Most people who know of the PNG file format think of mainly two features: its better compression in comparison to GIF, and its provision for an alpha channel (that is, variable transparency). However, the PNG file format offers many more features. This tutorial will elaborate on the PNG colour types and chunks.

Colour type and bit depth[edit]

PNG images have five colour types:

Greyscale (type 0). Every pixel in such an image has the same value for its Red, Green and Blue intensities.
Truecolour, or RGB (type 2). Each pixel may take any value for its Red, Green and Blue intensities within the range (the bit depth).
Greyscale with alpha (type 4). In addition to the grey value, each pixel can have a value determining how much of the background shows through it.
Truecolour with alpha, or RGBA (type 6). As above, but for truecolour images.
Indexed, or paletted colour, or colourmapped (type 3). To save on file size and application memory, the possible colour values each pixel can take are stored in an index at the beginning of the file, and referenced in the image data portion of the file. The price is fewer possible colours or transparency values than with the other types.

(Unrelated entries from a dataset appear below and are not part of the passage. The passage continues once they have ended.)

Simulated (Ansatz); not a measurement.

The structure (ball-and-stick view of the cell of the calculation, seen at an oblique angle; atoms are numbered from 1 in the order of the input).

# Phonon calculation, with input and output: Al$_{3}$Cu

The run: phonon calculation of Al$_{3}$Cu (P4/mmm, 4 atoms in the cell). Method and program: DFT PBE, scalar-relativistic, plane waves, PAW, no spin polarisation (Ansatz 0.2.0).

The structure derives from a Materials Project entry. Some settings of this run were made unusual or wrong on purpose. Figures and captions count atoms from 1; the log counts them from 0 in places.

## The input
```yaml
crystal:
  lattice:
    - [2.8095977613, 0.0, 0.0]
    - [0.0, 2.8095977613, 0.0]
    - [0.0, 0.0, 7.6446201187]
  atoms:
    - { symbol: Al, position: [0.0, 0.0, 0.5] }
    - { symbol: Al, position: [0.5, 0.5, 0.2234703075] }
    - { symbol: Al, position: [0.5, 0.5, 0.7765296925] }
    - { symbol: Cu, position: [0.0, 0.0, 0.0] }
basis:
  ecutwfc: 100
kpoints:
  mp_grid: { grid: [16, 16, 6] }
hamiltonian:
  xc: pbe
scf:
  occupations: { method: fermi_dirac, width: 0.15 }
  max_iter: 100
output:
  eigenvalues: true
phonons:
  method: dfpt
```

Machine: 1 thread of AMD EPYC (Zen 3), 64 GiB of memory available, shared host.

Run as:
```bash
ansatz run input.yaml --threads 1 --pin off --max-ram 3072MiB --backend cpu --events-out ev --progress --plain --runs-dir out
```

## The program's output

The number of colours is determined by the number of bits given to each pixel. The number can only be a power of two (1, 2, 4, 8 or 16), and even then, not all of those numbers are allowed in all the colour types.

Here is a breakdown of the combinations of colour types and bith depths:

Greyscale[edit]

All bit depths are possible in this mode, ie the bit depth can be 1, 2, 4, 8 or 16.

Bit depth 1 means an image containing only black (Web hex triplet #000000) and white (#FFFFFF).
Bit depth 2 means an image with greys in intensities of zero (black, #000000), one third (#555555), two thirds (#AAAAAA) and full (white, #FFFFFF).
Bit depth 4 means an image with greys in 16 intensities, from zero to full in steps of one-fifteenth (#000000, #111111, #222222 and so on until #FFFFFF).
Bit depth 8 means an image with 256 shades of grey, the type of image usually thought of as “greyscale”.

Bit depths 2 and 4 are rare; I haven’t found them in the wild, and I’ve managed to produce them only on purpose, by using a program called ppmdist (of the Netpbm tools), which takes the total number of colours in an image and distributes them in equal intensities. In any case, encoders are required to be able to read them, and I have not encountered any problem in that regard so far.

Bit depth 1 for greyscale and for indexed colour produces the same result (but read about a slight difference later), so it depends on the image editor which one you get in the end.

Bit depth 8 for greyscale and for indexed colour (if the latter has only values in which Red, Green and Blue are the same) produces the same result. Some applications may have trouble coping with the greyscale colour type. A few months ago I handed off a greyscale PNG to digital photo development and it came out freaked (rainbow colours); when I handed out the same image but converted to indexed colour, it worked.

Truecolour[edit]

Bit depth 8 or 16 is valid for this colour type. Truecolour has three colour channels for each pixel—Red, Green, Blue—so the total number of bits for each pixel is calculated by multiplying the bit depth by three.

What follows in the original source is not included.